The Internal Revenue Service announced on September 14 that it was “increasingly alarmed” about potentially abusive submissions for tax credits under the Employee Retention Credit (ERC), which is a tax credit passed in conjunction with relief promulgated under the CARES Act. Citing a backlog in reviewing current claims and warning about aggressive promoters pushing employers to take questionable tax positions, the IRS announced an aggressive crackdown on enforcement under the ERC program. The IRS guidance also provides for a longer processing time for current submissions as well as relief programs for ineligible employers that applied for the credit.
This Q&A summarizes what the announcement means for employers that have already filed an ERC claim as well as for those that are thinking about filing a claim in the future.
What is the basis for filing an ERC claim?

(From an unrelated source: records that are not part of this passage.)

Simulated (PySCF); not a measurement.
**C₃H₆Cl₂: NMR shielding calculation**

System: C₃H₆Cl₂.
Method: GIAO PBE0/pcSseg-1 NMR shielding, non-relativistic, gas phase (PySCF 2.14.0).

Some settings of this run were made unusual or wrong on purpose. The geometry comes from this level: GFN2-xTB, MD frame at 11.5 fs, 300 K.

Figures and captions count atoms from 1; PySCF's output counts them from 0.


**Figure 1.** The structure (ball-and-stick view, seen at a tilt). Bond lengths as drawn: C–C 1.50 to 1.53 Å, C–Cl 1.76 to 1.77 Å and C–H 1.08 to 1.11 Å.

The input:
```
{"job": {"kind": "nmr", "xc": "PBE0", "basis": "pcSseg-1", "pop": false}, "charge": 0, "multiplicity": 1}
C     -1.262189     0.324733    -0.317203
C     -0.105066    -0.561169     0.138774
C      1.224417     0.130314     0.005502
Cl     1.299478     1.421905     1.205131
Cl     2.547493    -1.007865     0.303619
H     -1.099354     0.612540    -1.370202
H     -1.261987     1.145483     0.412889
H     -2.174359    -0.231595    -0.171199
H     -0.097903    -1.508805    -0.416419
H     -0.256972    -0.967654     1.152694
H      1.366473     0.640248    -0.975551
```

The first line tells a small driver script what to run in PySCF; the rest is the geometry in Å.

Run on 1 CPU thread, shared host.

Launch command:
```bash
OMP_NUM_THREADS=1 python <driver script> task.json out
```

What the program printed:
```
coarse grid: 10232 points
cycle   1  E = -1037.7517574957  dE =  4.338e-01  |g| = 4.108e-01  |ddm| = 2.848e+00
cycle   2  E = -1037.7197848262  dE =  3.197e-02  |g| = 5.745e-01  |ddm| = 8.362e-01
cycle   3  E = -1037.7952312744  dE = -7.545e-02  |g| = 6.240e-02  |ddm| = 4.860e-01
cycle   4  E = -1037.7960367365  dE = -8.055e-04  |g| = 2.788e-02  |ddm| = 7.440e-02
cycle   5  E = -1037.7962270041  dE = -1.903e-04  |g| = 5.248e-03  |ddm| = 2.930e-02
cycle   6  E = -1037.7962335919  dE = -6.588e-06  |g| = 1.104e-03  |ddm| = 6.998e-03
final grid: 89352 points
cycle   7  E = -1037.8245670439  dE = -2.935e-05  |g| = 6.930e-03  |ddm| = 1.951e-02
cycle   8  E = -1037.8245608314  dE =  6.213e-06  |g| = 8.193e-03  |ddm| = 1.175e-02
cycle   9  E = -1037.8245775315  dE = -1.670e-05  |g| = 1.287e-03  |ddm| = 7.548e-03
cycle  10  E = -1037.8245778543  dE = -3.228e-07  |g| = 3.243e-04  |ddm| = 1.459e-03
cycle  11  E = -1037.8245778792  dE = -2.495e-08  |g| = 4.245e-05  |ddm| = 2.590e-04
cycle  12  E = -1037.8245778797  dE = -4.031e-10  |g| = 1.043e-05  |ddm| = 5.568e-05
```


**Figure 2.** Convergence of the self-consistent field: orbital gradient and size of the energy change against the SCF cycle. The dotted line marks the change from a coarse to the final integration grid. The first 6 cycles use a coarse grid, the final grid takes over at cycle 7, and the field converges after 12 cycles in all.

There are two bases for employers to claim the ERC. The first is a “decline in gross receipts,” which is a mathematical calculation that compares income during eligible quarters during 2021 and 2022 to similar quarters during 2019 and 2020. Because the decline in gross receipts test is objectively determinable, the IRS has not scrutinized submissions under this standard to the same degree as those employers that filed under the second eligibility test — the “governmental order test.” Under the governmental order test, an employer has to experience a “suspension of operations” due to a qualifying governmental order. The test is based on relevant facts and circumstances and is intended to apply only if there is a more than nominal suspension of operations. The IRS is concerned that employers are taking aggressive tax positions with respect to the governmental order test, often in reliance on advice of unscrupulous promoters and advisers.
What does the announcement mean for employers that have already filed a claim but not yet received a refund?
For employers that have already filed a claim but not yet received a refund, the guidance has different implications depending on whether the employer wants the IRS to continue processing its submission:
- For those employers that want to continue their submission, the wait to receive a refund will take longer. The IRS stated the standard wait time will expand from 90 days to 180 days. In reality, many employers have waited longer than the standard time to receive a refund, even before the new announcement. In sum, employers can expect to wait at least 180 days to receive an ERC refund, but should plan to wait for up to a year or longer. Employers can also expect more detailed information requests from the IRS when claims are processed.
- For employers that have already filed a claim but do not want to continue pursuing their submission, the IRS unveiled a special withdrawal option. Under this option, employers can withdraw a pending submission even if the employer is currently under an IRS audit. The guidance suggests that this option will allow employers to avoid potential civil penalties as well as avoid the newly announced settlement program intended to recoup payments made to ineligible employers. The IRS will announce new details on the special withdrawal option soon.
How does the announcement affect employers that have already received a refund under the ERC?
It does not affect refunds that were previously paid, although employers that received a refund may want to reconsider their eligibility in light of the enhanced enforcement initiative. The IRS warned that taxpayers were taking overly aggressive positions in applying for the ERC and announced a new initiative to audit employers that previously received refunds, as well as an initiative to pursue criminal investigations against employers and tax preparers that submitted fraudulent claims. The IRS also announced that it would unveil a “settlement program” for employers that received an ineligible refund and repay the amount. Under this program, employers can make repayment of the refund without penalties and without future compliance enforcement.
What should employers do if they have a valid claim but have not yet submitted it to the IRS?
The guidance does not extend the deadlines to submit a claim, which are quickly approaching. For eligible credits for the first quarter of 2020, the deadline to submit an amended tax return is April 15, 2024. Employers that want to submit a claim should consult with a trusted tax professional to ensure the claim is eligible for the ERC.
What should employers do if they already submitted an application but are unsure about their eligibility for the ERC?
Consult a reputable tax professional immediately. The IRS specifically criticized the numerous consulting firms that advised employers to apply for the ERC on the basis of fraudulent or questionable evidence. Accordingly, the IRS described a number of “red flags” that employers should pay attention to when analyzing whether their consultant provided legitimate and reliable advice on the ERC. Some of the red flags include:
- Consultants with aggressive public advertising that promises eligibility for the program without an analysis of a taxpayer’s individual situation, or promises of a “second opinion” on eligibility for the credit.
- Advisers that take a percentage of the credit received rather than work on an hourly or fixed-fee basis.
- Companies that promise an “easy application process” and fail to include key details in determining eligibility, such as the fact that supply chain disruptions will not typically result in eligibility for the ERC.
What are the potential penalties for accepting the credit based on inaccurate or ineligible criteria?
The IRS can impose civil and criminal penalties as well as seek repayment of the amount of the credit previously claimed. Typically, the IRS will seek to impose penalties and repayment through the audit process.